Hi there jaded and welcome here :)

Well I never got on with my sister and still do not really. We do love each other but we never get on. So i know how much your sister can hurt you when you fall out. thing is your 20 years old ye. In a few years you may not be living together and if you then fall out it well be a lot harder to get to the speaking stage again. So if you think she is basically a good person and you would like to keep in contact with her now is the time to make sure you try and fined some ground where you both can get on. If you can or even want to. Sometimes, only sometimes it best that you stay out the way of one another.

As for your mum thinking is not appropriate for you to live on your own. Well-I was 20 when I moved out. Am a guy BTW. But even so. Your 20. If you wont to move out then do it. Your mum should not be able to stop you at 20. It is normal when you get to a certain age that you would wont your own space. most ppl can not afford to move out now days on there own. But if you feel that you would be happier with your own place then what's stopping you? And if your mum says I don't think this its appropriate. just say well that's your opinion and I hope if am not happy then I can come back. Also if you did have some space away from your sister then maybe you would get on better.
 
hey thanks! =]

and yes i noticed when we're apart for quite a bit, we're not at each others throats as much. what hurts the most is that there was a time ago we shared alot together, loved one another's company and it was all mutual. im afraid things will never be that way again. i really miss the old days in terms of my family and i. im not sure if i hurt her in some way i wasnt aware of ....and that to this day she holds a grudge or something.


i think i should move out. i would be much happier. because im starting to believe i developed anxiety and this rib cage cartilage inflammation from my emotional stress at home. :(
 
Well your sister is at an age when she is trying to fined her self I Guss as well. pluss your at an age where your wanting your own space.
OK you may have done things to hurt her in the past and her you. But its just what siblings do. If you never hurt one another you would not be normal.

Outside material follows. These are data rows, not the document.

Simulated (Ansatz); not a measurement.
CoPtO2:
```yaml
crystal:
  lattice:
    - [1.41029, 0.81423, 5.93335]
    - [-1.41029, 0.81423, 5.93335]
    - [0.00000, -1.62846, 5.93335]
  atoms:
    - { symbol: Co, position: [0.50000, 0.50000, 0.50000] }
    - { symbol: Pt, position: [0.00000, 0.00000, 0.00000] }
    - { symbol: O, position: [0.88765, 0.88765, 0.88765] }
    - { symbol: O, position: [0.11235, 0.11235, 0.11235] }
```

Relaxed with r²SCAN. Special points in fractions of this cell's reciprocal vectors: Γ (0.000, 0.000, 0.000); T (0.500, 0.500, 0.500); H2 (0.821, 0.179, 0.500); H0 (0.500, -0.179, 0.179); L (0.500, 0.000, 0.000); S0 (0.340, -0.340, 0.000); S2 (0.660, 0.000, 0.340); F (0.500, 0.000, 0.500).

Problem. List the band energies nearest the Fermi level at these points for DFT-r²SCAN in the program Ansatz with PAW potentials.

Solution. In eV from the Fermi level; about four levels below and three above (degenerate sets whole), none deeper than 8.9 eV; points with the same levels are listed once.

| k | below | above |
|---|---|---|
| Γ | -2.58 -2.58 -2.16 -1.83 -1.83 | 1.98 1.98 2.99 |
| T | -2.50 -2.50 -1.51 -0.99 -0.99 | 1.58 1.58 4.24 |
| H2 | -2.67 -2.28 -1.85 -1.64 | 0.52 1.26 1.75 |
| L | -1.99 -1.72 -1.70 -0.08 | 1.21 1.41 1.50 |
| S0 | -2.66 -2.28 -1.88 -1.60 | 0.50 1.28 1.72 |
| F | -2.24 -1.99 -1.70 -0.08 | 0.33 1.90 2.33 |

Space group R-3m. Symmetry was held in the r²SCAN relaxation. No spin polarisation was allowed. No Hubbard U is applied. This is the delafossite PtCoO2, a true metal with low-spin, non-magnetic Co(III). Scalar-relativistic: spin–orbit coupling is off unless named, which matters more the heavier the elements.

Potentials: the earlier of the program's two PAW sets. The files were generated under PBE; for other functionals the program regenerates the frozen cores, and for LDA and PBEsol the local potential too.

I think if you did move out then you could very well fined your sister supporting you. My sister Burt me somethings like cooking stuff and that when I moved out :) It can be a scary thing moving out on your own. For me it made me a stronger person cos of it.
 
Hi

Well I'm the second of three siblings. I have an older brother(25yrs) and a younger sister(18yrs), so I can kinda relate to your problem in a lot of ways. I'm 22 right now and live with my parents, my brother and sister. We normally get along just fine. But we really don't spend too much time with each other. I used to share the room with my brother, well he being older had some kind of authority over me, but we always made decisions together so that both could be fine. Sometimes i just had to give in and do what he said, because I realized that sometimes the problems that came over fighting were even worst. Like 4 years ago he finally moved to another room... man it was like heaven to me, It is so good to be able to have a space just for you, do the stuff the way like it. I move the furnish almost every week lol trying to find the perfect spot for my stuff. Lol I ended up talking about me and I didn't talked about your problem... but well now that you know my story you will be able to figure why i feel this way about my family.

I think that the real solution to your problem is to move out but I know is not easy at all and that there are probably other details that stop you from moving than what you said. So I want to try and share the things that make problems between me and my family.

I really try to stay as far as I can from brothers, I do this because I have a problem spending too much time with the same people. Sometimes I get mad at my brother because my parents always use him like an example of how i should do things and even if he is wrong he keeps convincing my parents that he did well and telling them I should do the same. Maybe you sister feels this way, that you have grown to be an "adult" and are on your parents side even if you do it for the best.

With my sister I don't have too many problems, well sometimes she is sensible about little things that I don't even know. One time I told her something and she just left my room without saying a word. The whole week she was a pain to me, and when I asked why she was like that to me, she told me she was still mad because of the thing a week ago! I didn't even remembered saying something to her. So if you say your sister started to be like that not long ago then maybe you can think of an event that might have triggered that kind of behavior and is now affecting the way your sister feels about you.
 
Get a roommate then move out. What your mother does and does not approve of can't run your life once you are independent.

I had serious problems at home I moved out when I was 19, our relationship is a little better now that we have our own space.
 
((((((((((xxjadedxx)))))))))))))))
Have you been able to sit down and tell them how you feel? I wonder if they realize how miserable you are? With seven kids, it's probabley easy to get lost and unoticed in the crowd. I hope things work out for you. Im always here if you need someone to talk to.
 
- unfortunately i can't sit down with them and talk to them about how i feel. they dont seem to love me the same way they love the second oldest child (who is also younger than me by about a year). they treat her like shes the oldest and not me and it kills me inside because im the oldest child not her. this makes me soo angry. =[ i dont know what happen over the years. =[ its like i lost touch with all my siblings or something and my terrible relationship with my 16 yr old sister isnt helping. it seems they always take her side.